Negroponte Advises New Diplomats to Seek Challenging Posts
Thom Shanker
NYT, February 21
WASHINGTON, Feb. 20 — Entering his first full week as deputy secretary of state, John D. Negroponte on Tuesday urged a graduating class of new diplomats to seek overseas assignments in challenging, difficult and even hazardous posts.
Mr. Negroponte, only the third career Foreign Service officer to hold the deputy position, said the diplomatic corps was shifting its weight from historic centers of politics and policy to increase the American presence in world capitals more subject to turmoil.
Potential assignments in Iraq were very much on the minds of many students at the Foreign Service Institute, where 4 members of this class of 75 will go to work in Baghdad or with provincial reconstruction teams throughout the country.
Mr. Negroponte’s comments will resonate across the diplomatic corps because of an animated interagency debate here in Washington about the proper way to share the burden among the government’s civilian agencies and the military to carry out the Bush administration’s new Iraq strategy.
“The impact of our presence at some of those remote places, pound for pound, is really much higher than if you are in Western Europe or somewhere where you kind of blend into the scenery,” Mr. Negroponte said.

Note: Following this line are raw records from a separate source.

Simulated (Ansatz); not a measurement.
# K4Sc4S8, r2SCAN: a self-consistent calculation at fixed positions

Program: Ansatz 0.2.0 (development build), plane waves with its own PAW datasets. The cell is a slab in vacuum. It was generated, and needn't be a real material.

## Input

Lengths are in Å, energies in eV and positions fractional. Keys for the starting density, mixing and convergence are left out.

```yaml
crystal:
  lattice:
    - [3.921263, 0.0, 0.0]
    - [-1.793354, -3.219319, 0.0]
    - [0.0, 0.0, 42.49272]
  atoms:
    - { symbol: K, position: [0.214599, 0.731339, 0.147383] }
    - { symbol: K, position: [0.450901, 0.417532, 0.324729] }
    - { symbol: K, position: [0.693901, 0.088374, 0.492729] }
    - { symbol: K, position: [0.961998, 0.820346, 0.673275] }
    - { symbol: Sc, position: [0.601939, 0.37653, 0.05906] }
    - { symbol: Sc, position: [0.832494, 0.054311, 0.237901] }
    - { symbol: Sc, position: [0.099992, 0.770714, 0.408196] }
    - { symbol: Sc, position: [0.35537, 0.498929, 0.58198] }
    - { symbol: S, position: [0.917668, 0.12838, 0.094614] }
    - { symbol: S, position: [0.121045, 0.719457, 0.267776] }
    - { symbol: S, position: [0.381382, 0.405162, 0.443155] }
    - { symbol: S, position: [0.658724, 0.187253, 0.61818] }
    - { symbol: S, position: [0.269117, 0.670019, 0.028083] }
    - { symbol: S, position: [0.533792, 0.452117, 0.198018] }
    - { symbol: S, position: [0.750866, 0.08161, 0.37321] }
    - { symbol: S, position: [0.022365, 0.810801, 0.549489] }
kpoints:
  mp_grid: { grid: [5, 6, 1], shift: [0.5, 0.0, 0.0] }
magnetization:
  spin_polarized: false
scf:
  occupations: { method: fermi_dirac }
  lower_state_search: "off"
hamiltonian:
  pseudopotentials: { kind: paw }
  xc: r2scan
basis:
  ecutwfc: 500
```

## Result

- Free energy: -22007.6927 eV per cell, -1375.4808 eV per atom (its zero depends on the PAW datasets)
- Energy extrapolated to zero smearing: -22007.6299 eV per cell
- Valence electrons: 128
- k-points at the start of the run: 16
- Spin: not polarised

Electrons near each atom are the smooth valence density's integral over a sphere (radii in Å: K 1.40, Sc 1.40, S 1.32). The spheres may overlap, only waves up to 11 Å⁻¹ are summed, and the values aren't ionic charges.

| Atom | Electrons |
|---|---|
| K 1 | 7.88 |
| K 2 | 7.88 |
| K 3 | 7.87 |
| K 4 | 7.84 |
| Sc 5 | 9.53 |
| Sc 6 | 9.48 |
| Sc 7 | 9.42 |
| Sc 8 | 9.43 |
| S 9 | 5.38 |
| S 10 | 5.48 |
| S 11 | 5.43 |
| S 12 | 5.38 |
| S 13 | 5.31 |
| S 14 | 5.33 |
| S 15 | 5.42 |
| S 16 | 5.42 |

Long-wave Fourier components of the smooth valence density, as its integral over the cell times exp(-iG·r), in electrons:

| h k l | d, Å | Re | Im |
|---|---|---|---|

Mr. Negroponte, who served in 2004 and 2005 as American ambassador to Iraq, a hardship assignment in which family members are not allowed, told the class that in his new position he intended “to make sure that the State Department is doing the best it can, is doing its share, in contributing to our efforts in Iraq, and doing it in the most efficient and effective way possible.”
He said “one of the things we are going to have to reflect on, considerably, in light of our Iraq experience is, going forward, how best should we organize to respond to these types of situations, these situations in the future.” And he added: “We are just working this out. And I think it is going to take time.”
Mr. Negroponte moved to the No. 2 job at the State Department after spending nearly two years as director of national intelligence.
In an interview after his remarks, Mr. Negroponte said his policy focus in the new job would be on Iraq, on Northeast Asia, in particular China, and on Latin America, even as he tends to the day-to-day management of the State Department bureaucracy that is the deputy’s historic responsibility.
He said a global shift in diplomatic assignments begun under Secretary of State Condoleezza Rice would move just under 300 of its 6,000 Foreign Service officers from traditional embassy posts to more far-flung locations, and not just Iraq, where new threats challenged American interests.
“I would not call this a radical shift, but it is a shift nonetheless,” Mr. Negroponte said. “It is one that maybe was a while in coming.”
Mr. Negroponte, 67, spoke at length of the personal satisfaction he had taken in the fact that all of his overseas assignments during 41 years in the Foreign Service were in the developing world, except for two tours: one, a stint in Salonika, Greece, and the other at the Paris peace talks to end the war in Vietnam.
Mr. Negroponte had extensive experience in Vietnam during the war, arriving in the early 1960s on his second foreign posting.
Mr. Negroponte made clear that he recognized that the yearlong, unaccompanied assignments to posts in Iraq are challenging, both for diplomats and for family members left behind. And he pledged that the State Department was paying careful attention to the professional and personal needs of those Foreign Service officers sent into harm’s way.
“I don’t wish unaccompanied assignments, at least not in too-large doses, on anybody, having just done one in Iraq,” Mr. Negroponte said. “It is always stressful.” But, he said, “I think we all came into this business with our eyes open.”
The changes in emphasis described by Mr. Negroponte already are being felt at the Foreign Service Institute, where enrollments in Arabic language training have quadrupled to 450 since 2001. The institute also has increased enrollments in Chinese and Persian.
The largest State Department presence overseas today is in Iraq, with more than 140 Foreign Service officers in Baghdad and more than 50 others in provincial reconstruction teams. That number is to grow by about 350, to include Foreign Service officers and State Department contractors with specialized skills, under the new Iraq strategy that calls for doubling to 20 the number of teams.
Recalling his own diplomatic experiences in Asia and Latin American, Mr. Negroponte said junior Foreign Service officers in these less-traditional posts would have far higher profiles than if they were serving in London, Paris or Rome.
In the interview, he discussed what he considered realistic goals in his new role, having become the State Department’s No. 2 officer in the final two years of an administration.
“It is quite different than coming in at the very beginning, when the latitude, if you will, for new ideas is probably greater, the scope for new ideas is probably greater,” he said. “You’re not a caretaker. There are big issues out there. But radical new departures? I think it would be unrealistic.”